Descriptions, Reviews, Etc.
Publisher Description:
A history of fragmentary--or interrupted--writing in avant-garde poetry and prose by a renowned literary critic.

In Interruptions: The Fragmentary Aesthetic in Modern Literature, Gerald L. Bruns explores the effects of parataxis, or fragmentary writing as a device in modern literature. Bruns focuses on texts that refuse to follow the traditional logic of sequential narrative. He explores numerous examples of self-interrupting composition, starting with Friedrich Schlegel's inaugural theory and practice of the fragment as an assertion of the autonomy of words, and their freedom from rule-governed hierarchies.

Bruns opens the book with a short history of the fragment as a distinctive feature of literary modernism in works from Gertrude Stein to Paul Celan to present-day authors. The study progresses to the later work of Maurice Blanchot and Samuel Beckett, and argues, controversially, that Blanchot's writings on the fragment during the 1950s and early 1960s helped to inspire Beckett's turn toward paratactic prose.

The study also extends to works of poetry, examining the radically paratactic arrangements of two contemporary British poets, J. H. Prynne and John Wilkinson, focusing chiefly on their most recent, and arguably most abstruse, works. Bruns also offers a close study of the poetry and poetics of Charles Bernstein.
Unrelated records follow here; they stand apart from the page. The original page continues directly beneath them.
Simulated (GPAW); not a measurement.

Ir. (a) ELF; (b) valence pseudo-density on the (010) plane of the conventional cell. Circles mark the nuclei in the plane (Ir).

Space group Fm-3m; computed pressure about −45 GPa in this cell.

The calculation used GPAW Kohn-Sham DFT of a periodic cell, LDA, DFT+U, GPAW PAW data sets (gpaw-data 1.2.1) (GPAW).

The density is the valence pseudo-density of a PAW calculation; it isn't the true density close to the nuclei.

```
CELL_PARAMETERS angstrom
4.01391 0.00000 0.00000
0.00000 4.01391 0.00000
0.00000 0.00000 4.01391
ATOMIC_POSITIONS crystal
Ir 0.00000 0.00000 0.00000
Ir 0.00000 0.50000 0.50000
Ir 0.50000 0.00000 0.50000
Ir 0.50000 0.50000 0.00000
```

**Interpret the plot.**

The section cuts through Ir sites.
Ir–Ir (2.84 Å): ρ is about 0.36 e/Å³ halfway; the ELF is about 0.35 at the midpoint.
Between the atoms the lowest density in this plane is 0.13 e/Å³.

Interruptions concludes with two chapters about James Joyce. First, Bruns tackles the language of Finnegans Wake, namely the break-up of words themselves, its reassembly into puns, neologisms, nonsense, and even random strings of letters. Second, Bruns highlights the experience of mirrors in Joyce's fiction, particularly in Dubliners, Portrait of the Artist as a Young Man, and Ulysses, where mirrored reflections invariably serve as interruptions, discontinuities, or metaphorical displacements and proliferations of self-identity.